It is worth recalling Anti-Climacus’s typology of despair. First of all, there is the despair which springs from a sense of infinitude and possibility – a lack of attachment to the world, a lack of definition or finitude; the temptation to fantasy and imagination. Secondly, and conversely, there is the despair of finitude and necessity – too much attachment to the world; one’s existence is defined by tasks and duties; the temptation to join the crowd or the mass; fatalism, determinism. Thirdly, there is also a despair which is as it were ignorant of itself, of its true nature. This seems to be linked, fourthly, to a general weakness, whereby one does not have the strength to become a self. The despair of youth, sighing over a future; the despair of age, sighing over lost youth. Here, one might despair over everything earthly – a despair, here, of one’s incapacity to escape despair. One senses the infinite, the eternal, in as it were its negative aspect (one is suspended between the two sides of the self). This is what Anti-Climacus calls indesluttede, which is translated, somewhat awkwardly, as inclosing reserve, in which the self is as it were shut up in itself. Inclosing reserve admits of degrees – it is possible to do so whilst retaining ordinary relations with the world, but it can also become more severe. Then, fifthly, there is the defiant, demonic despair of one who rejects God.
Presumably, Judge William has already passed through despair and chosen himself. Nevertheless, there is a suggestion that he, too, despairs, since he still does not understand that his will lies in God’s gift. Am I right to think he will not allow himself to be born out of despair – to have done with the sickness unto death? As Anti-Climacus argues, death, for the Christian, is no longer simply opposed to physical life. It is possible to die into a new life: to die through despair and to be born anew. Then Judge William despairs even if this despair does not manifest itself directly (see the third type of despair in the previous paragraph). - I should reread the pages on marriage from Either/Or. Broadly, crudely, I venture that the Judge is not aware of his despair because of his relationship with his wife which in some respect shelters him from God. This, no doubt, is too quick - but Quidam's Diary, placed after the long letter from the Judge in Stages on Life's Way, perhaps attests to a despair of which the Judge is not yet capable.

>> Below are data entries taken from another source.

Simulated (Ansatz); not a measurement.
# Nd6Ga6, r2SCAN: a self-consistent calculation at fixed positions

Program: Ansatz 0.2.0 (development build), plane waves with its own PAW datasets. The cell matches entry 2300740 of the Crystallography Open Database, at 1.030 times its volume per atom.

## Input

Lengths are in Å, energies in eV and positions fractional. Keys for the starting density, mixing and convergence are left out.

Ah, the mysteries of Kierkegaard's authorship. It would be pleasant to enter this labyrinth and spend a life wandering its byways. And with what result? True, a life pleasantly spent is already a great deal - and perhaps it is enough. But there is the leap beyond commentary through which one might be able to write, just to write, a 'work of philosophy'. Is this possible? It is a false alternative; remember the great commentaries which are more than commentaries - Heidegger's lectures, for example. But what would it be to start a book in your own name? Perhaps there is a kind of despair, a doubt (fortvivlelse), fostered by academia: one is never able to start, to resolve to start, to bring oneself into the beginning that would allow a work to be born. Having finished my book review, and with only the task of writing an abstract between me and the drafting of my second book, I wonder whether the pleasantness of writing conceals a kind of despair. Isn't academic writing - the apparent proficiency of writing - already a ruse and an alibi?